The departmental range and cost
of enterprise policy
34. The breadth of these concerns means that enterprise
policy spans the activities of the Treasury, the DTI, the DFES,
the Inland Revenue and other Departments, with substantial enterprise-related
resources at the disposal of the Regional Development Agencies
as well as the devolved authorities in Scotland, Wales, and Northern
Ireland. The role of the Small Business Service (SBS) has been
enhanced to become a centre of expertise for Government on small
business issues, to develop the quality of business support services
and to measure service progress against market outcomes at regional
local and national levels (HM Treasury/SBS (2000b) p.2).

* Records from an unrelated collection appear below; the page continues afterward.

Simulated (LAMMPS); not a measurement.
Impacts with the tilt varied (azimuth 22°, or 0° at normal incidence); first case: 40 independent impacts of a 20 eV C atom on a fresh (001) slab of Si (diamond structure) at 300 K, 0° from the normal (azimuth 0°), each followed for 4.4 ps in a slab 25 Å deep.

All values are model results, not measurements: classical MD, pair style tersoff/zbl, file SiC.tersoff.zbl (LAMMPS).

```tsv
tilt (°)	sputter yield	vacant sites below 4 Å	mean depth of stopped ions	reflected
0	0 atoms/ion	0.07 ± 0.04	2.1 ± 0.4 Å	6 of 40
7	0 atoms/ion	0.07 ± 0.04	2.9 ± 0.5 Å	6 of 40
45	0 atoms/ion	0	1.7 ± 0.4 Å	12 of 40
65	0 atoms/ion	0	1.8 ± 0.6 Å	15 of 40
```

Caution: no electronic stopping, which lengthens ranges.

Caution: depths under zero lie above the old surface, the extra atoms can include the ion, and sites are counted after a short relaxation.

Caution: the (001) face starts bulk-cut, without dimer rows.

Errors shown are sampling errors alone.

35. The range of policies to support enterprise on
the grounds set out above (para 32 and 33) spans the entire range
of business experience from starting a business, through the trading
and planning environment, investment activity, employment and
training, and growth of the enterprise. The estimated total cost
of this support within the UK was just under £8 billion in
2002. Appendix 6 provides a broad breakdown of this sum by Department.
A detailed listing of this support by programme and administering
department is set out in Appendix 7, whilst Appendix 8 provides
a breakdown by the purpose of the programmes in terms, for instance
of start-up, growth, the trading environment and access to finance.
36. Appendix 6 reveals the full range of departmental
involvement. The total annual sum of just under £8 billion
includes around £2.6 billion of tax relief associated with
the Enterprise Investment Scheme (EIS) and Venture Capital Trust
(VCT) scheme and the range of tax changes associated with setting
lower rates of small firm corporation tax, and changes in capital
gains tax. Around £3 billion is shown as agricultural
support activities which derive from the receipts under the Common
Agricultural Policy (CAP). This money goes to support farming
activity and therefore ranges from small holdings to large corporate
firms. It is not focussed on either SMEs or entrepreneurship
as such but does constitute financial support for companies (farms).
It is worth noting that the UK obtains less than £250 million
a year in EU non-agricultural support funding.